After years of public speculation, AT&T has finally lost its US exclusive on Apple’s megastar smartphone. As consumers prepare for the arrival of the Verizon Wireless (VZW) iPhone, we address some questions about the impact of this development.

Just how many iPhones will they sell?clip_image002

AT&T customers bought an average of around 4 million iPhones per quarter in 2010. Even if VZW achieves a conservative half of that run rate, it could mean 8 million CDMA iPhones shipped domestically in the first year. In addition to newcomers from other carriers, buyers will include existing subscribers, whose contracts will steadily come up for renewal over the next two years.

Of course, no longer the only option for iOS enthusiasts, AT&T volumes of the iPhone are likely to suffer this year. We can reference the end of iPhone exclusivity in Western Europe for an example of what may happen. As our Handset Country Share Tracker service shows, Apple’s peak share at exclusive carrier O2 UK was 10%. By the time the phone was also introduced at Vodafone and Orange, Apple’s share was roughly just 5-6% with each carrier.

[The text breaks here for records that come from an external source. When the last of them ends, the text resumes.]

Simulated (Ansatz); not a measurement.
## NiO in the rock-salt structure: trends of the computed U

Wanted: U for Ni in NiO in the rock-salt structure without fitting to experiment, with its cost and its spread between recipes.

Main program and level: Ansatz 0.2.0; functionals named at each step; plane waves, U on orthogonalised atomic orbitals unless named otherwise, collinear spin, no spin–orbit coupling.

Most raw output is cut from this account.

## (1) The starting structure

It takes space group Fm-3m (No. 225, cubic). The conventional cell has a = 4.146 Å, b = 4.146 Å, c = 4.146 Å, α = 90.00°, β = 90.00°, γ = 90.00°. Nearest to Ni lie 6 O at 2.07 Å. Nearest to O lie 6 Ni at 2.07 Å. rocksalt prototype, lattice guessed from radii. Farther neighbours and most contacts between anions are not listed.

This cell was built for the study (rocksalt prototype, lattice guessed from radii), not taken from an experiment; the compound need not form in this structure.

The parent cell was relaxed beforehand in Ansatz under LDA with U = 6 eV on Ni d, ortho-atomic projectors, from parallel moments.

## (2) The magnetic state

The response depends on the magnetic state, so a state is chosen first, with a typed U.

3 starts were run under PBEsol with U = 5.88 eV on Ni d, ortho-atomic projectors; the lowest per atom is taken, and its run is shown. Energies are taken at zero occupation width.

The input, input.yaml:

Thus, while Apple’s total volumes are going to benefit as a result of this week’s announcement, neither carrier should expect to see the iPhone account for anywhere near the huge 70% of smartphone volumes that AT&T recorded in Q3 2010.

What impact will the network have?

Aside from a revised radio section and some cosmetic tweaks, the availability of a Wi-Fi hotspot feature is the only official new feature of the VZW iPhone. But AT&T defectors may find one other difference – the inability to simultaneously use voice and data on a CDMA network. As Droid users know, Wi-Fi data access can be used as a limited substitute, but expect outcries of a “lesser” experience from some frustrated buyers. Of course, the inevitable LTE iPhone (in 2012, perhaps?) will eventually equalize this matter.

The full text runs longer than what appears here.